Positivity is to be encouraged but the best teams take their chances when they arise and in the video we see both Ma’a Nonu and Quade Cooper put it to good use to do just that.

Recently Saracens have also been using it as a weapon to turn rushing defences that are trying to shut down their expansive game, allowing their wingers and fullbacks the chance to outpace the turning defenders in the corner.

Two things that are really worth paying attention to in the video are how the Saracens players communicate when the kick is on, with Chris Ashton very obvious in signaling to Owen Farrell where he wants the ball, and Farrell’s excellent kicking technique when threading the ball through.

The end-over-end technique he uses keeps the ball’s path true and makes it travel in a straighter line than if kicked on the side. Additionally, topping the kick makes the ball pop up perfectly for Ashton as he crosses the line.

The kick is almost inch perfect. It’s clearly something they work on collectively in training, and something teams of any level can look to work into their attacking game plan by spending 5 minutes at the end of a session, with players practicing the kicking technique and the re-gather and then finishing of the kick to score.
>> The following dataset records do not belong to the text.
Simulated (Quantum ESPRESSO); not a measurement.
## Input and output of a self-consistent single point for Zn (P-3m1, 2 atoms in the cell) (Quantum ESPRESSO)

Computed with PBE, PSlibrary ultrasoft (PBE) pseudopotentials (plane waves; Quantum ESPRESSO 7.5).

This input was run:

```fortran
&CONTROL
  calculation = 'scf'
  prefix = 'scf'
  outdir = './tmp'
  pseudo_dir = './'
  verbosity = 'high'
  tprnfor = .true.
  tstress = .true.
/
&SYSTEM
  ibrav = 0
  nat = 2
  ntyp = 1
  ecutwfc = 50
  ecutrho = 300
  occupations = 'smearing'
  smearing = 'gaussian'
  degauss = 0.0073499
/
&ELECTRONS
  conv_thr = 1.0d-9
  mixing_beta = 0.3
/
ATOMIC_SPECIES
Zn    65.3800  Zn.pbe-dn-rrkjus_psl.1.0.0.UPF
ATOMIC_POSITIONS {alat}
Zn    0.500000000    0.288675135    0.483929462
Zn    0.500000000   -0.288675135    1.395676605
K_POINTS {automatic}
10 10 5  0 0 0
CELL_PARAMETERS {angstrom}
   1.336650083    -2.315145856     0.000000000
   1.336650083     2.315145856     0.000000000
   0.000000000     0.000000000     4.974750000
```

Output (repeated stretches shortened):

Again we stress like previous tactics, it’s all about approaching it with a positive mindset. Overused it becomes predictable but used at the right time it’s devastating, with defences having pushed up hard struggling to turn and beat attackers with a head start back.

As always please feel free to leave feedback and comments in the section below. Let us know what you think of the videos and if there is anything you are keen for us to look at in more detail.

About The Deadballarea

An Englishman living in France, Graeme Forbes runs Rugby Analysis website, thedeadballarea.com.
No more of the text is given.